But this arrangement has now been rendered obsolete by the ‘New Covenant’ inaugurated in Jesus Christ. The people of God have been transformed into a transnational voluntary fellowship of Christ-followers, no longer bound to any one territorial national political community, still less to one legitimated by one religion and protecting only that religion. In the era of the New Covenant, states no longer possess the right to express an official view of the truth of religious claims. By implication, that also means they may not decide that any religion should be endorsed or preferred. This suggests they should maintain a posture of impartiality towards religions, and indeed towards other ultimate truth-claims (such as secular humanism). That is one way of treating their citizens equally, which is another basic political principle originating in Christian theology. 

A religiously impartial state is not a morally empty state, but a limited state – a humble state.

Some will reply by claiming that this is a ‘secular liberal’ stance that abandons the political community to agnosticism, leaving a moral and spiritual vacuum at its heart. Rather, this view of the religious incompetence of the state is itself an outcome of Christian claims. These claims originated with the theologically orthodox seventeenth-century Dissenters but were eventually taken up by thinkers such as Locke and others in the broader liberal movement.  

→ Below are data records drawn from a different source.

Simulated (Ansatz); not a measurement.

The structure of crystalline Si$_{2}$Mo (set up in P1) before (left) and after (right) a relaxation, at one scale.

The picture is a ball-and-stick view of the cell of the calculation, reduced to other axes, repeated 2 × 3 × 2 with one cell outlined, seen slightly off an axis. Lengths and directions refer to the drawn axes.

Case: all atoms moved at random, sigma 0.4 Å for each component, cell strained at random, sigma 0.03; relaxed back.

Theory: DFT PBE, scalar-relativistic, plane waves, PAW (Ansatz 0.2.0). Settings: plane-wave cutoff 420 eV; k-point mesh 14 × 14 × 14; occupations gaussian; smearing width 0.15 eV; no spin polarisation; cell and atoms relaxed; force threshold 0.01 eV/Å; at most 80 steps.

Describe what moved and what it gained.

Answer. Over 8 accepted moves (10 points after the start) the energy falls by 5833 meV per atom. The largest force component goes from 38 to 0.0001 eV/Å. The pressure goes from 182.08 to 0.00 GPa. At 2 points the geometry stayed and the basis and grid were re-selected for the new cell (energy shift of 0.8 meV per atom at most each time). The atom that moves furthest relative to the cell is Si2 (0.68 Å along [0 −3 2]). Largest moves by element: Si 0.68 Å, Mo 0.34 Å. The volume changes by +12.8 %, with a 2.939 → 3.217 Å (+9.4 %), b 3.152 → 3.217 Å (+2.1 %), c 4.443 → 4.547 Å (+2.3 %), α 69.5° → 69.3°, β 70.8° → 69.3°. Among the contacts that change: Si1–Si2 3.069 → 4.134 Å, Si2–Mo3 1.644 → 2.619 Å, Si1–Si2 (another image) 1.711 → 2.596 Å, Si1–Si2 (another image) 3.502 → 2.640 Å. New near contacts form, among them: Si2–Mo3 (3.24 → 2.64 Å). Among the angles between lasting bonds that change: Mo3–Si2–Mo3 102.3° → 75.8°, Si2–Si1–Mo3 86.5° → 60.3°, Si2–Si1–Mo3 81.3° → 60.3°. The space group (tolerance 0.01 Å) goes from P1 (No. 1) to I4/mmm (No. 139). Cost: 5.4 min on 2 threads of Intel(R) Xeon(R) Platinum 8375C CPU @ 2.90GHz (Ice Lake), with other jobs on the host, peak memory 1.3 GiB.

A religiously impartial state is not a morally empty state, but a limited state – a humble state. It certainly needs the resources and challenges of faith communities, among many others, to fulfil its vocation to serve the common good. But it need not, and theologically may not, confer constitutional privilege on any religion or religious organisation. 

If the UK were to become such a state, its head of state could still be installed in a rich, morally freighted civil ceremony, perhaps in Westminster Hall, in which the monarch, and the governments acting in their name, could be solemnly charged to uphold ‘law, and justice, with mercy’ (as the Coronation oath puts it). Other European constitutional monarchies without coronations perform as well as ours on that score, mostly without any elements of an established church at all.  

The task of the Church of England and other churches, alongside other citizens, would be to project into political debate their particular visions of what these commitments mean, and employ all democratic means to hold governments to account for fulfilling them. They are already doing this; they could do so more effectively.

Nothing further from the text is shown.